Then I fired up my 1394 Bus Analyzer and after several experiments and server crashes one thing was evident. The 1394 adapter would always transmit exactly 51 packets before NMIing. Now, *always* and *exactly 51* are a strong indication that something a little special must be happening on the 52nd packet.
I knew of course that each packet uses 5 DMA descriptors in the DMA context program, each descriptor being 16 bytes, so I did some simple math: 5*16*51=4080. BINGO!!!
Each physical page of memory has 4096 bytes, so the 5 descriptors of the 52nd packet were on a physical page boundary. That's always a good start, although the DMA context program is being written in 'physically contiguous' pages so crossing the boundary shouldn't result in any surprises.

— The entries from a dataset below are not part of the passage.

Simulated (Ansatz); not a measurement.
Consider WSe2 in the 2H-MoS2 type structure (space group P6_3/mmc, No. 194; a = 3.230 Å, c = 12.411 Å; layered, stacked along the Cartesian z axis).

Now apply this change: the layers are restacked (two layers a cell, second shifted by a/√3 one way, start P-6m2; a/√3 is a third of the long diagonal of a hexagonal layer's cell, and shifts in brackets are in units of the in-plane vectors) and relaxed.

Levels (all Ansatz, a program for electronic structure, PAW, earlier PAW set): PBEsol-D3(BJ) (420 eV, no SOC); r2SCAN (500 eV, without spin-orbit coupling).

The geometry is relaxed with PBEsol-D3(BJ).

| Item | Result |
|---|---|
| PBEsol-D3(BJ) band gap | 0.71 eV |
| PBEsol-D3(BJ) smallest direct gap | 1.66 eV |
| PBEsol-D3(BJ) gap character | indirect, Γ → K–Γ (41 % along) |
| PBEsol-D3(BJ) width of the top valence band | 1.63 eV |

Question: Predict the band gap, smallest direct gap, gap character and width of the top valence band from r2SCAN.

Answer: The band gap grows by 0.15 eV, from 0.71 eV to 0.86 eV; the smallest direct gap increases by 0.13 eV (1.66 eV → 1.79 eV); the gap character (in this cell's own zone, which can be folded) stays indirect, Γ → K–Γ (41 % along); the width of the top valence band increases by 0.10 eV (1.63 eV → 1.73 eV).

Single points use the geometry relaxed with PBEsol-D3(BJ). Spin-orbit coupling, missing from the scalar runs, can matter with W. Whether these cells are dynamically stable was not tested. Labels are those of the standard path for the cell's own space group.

The NMI was caused by what we call 'isochronous transmit'. But there is also 'Isochronous receive' and it also uses 5 descriptors of 16 bytes each, but DID NOT crash on the 52nd packet, on the same machine of course.
How could that possibly be?

I studied the chip specs closely for any mention of anything related to physical page boundaries for the DMA context programs and sure enough... there was nothing. No restrictions whatsoever were mentioned.

Mind you, the code that is preparing the isochronous transmit context program was originally written back in 1999 so it has been literally tested on thousands of computers since then. This was sure a neat thing that was going down here. (Note: 1999 is more than 6 years ago, but I didn't work with drivers all the time ;-))

Then I studied our code again and soon I found out that the isochronous transmit was using 5 descriptors but the first one was a bit special, in fact something like a "double" descriptor. Since 4096-4080=16, then it became evident that this "double" descriptor was getting split in two physical pages (always physically continuous in memory).

Hmmm, I thought, maybe this machine is not too happy with this fact and crashes with the NMI at the moment the 1394 DMA chip is trying to read the 32-bytes of the next descriptor in one operation from two different physical pages.
This sounded plausible enough in my mind, so I started to give it a try.

Of course I was not sure that it was the correct reason, I mean it works everywhere else right?

I would have to change the code first then run it and see if the NMI goes away. But I estimated the correction to be at least a week's worth of coding, because too many things had to change in order to accomodate for the required 'holes' in the context program.
Classic case of a Catch-22. I can't put in 4-5 days of work just to test an idea! What if it was not the correct one?

Then something else came to mind... a quick and dirty solution... If I add 3 nop descriptors (nop="no op"="no operation") to each packet then I will have 8*16 bytes = 128 bytes. And sure enough 4096 is divisible by 128, so I would never have the special descriptor on a page boundary.
Of course this means 48 wasted bytes of physical memory for each packet, which is a very precious resource. The requests we deal with may contain thousands of packets, so that would be a non-trivial waste.

I didn't have to think twice before I decided that this was not an acceptable solution, but it was just fine in order to try out my theory!

And then came that precious moment of glory!!!
It worked like a charm :-)
My theory was right and bye-bye NMI #2.

Then I embarked on a 4-day effort to implement the proper solution that doesn't waste memory and works too.

Isn't it just so cool being a driver developer in your spare time? :-D

Have fun!
Dimitris Staikos